MA1521 Calculus for Computing
Differentiation and integration formulas aren’t particularly useful, as more comprehensive lists are provided in the paper.
Note: Taken in AY2024/25 Semester 1
Squeeze Theorem
If $h(x)\leq g(x)\leq f(x)$ when $x$ is near $a$, except possibly at $a$, and $\displaystyle\lim_{x\to a}f(x)=\lim_{x\to a}h(x)=L$, then $\displaystyle\lim_{x\to a}g(x)=L$.
Definite Integral and FTC
$\displaystyle\int_a^bf(x)dx=\lim_{n\to\infty}\left(\sum_{i=1}^n\left(\frac{b-a}{n}\right)f\left(a+k\left(\frac{b-a}{n}\right)\right) \right)=F(b)-F(a)$ given that $F$ is an anti-derivative of $f$. Alternatively, $f(x)=\displaystyle\frac{d}{dx}\int_a^x f(t)dt$.
Tests for Convergence/Divergence
n-th Term Test
For the series $\sum_{n=1}^\infty a_n$:
- If $\lim_{n \to \infty} a_n \neq 0$, then $\sum_{n=1}^\infty a_n$ diverges.
- If $\lim_{n \to \infty} a_n = 0$, the test is inconclusive.
Integral Test
For $\sum_{n=1}^\infty a_n$ where $f(n) = a_n \geq 0$:
- If $\int_1^\infty f(x) \, dx$ converges, then $\sum_{n=1}^\infty a_n$ converges.

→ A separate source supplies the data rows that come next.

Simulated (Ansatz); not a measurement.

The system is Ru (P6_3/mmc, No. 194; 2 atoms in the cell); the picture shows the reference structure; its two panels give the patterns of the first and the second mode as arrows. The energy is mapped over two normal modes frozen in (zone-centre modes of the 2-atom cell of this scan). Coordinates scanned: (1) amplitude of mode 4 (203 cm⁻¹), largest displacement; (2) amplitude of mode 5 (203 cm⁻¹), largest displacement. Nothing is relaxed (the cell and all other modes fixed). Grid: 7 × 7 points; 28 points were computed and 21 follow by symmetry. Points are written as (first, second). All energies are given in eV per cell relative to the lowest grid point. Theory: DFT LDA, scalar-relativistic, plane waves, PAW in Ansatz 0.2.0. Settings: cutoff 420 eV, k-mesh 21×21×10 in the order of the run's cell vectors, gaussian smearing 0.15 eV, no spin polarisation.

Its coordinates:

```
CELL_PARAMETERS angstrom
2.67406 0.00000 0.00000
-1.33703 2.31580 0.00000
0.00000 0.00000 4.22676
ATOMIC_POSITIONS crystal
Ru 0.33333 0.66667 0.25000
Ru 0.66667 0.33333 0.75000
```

- If $\int_1^\infty f(x) \, dx$ diverges, then $\sum_{n=1}^\infty a_n$ diverges.
Comparison Test
For $\sum_{n=1}^\infty a_n$ and $\sum_{n=1}^\infty b_n$ where $0 \leq a_n \leq b_n$:
- If $\sum_{n=1}^\infty b_n$ converges, then $\sum_{n=1}^\infty a_n$ converges.
- If $\sum_{n=1}^\infty a_n$ diverges, then $\sum_{n=1}^\infty b_n$ diverges.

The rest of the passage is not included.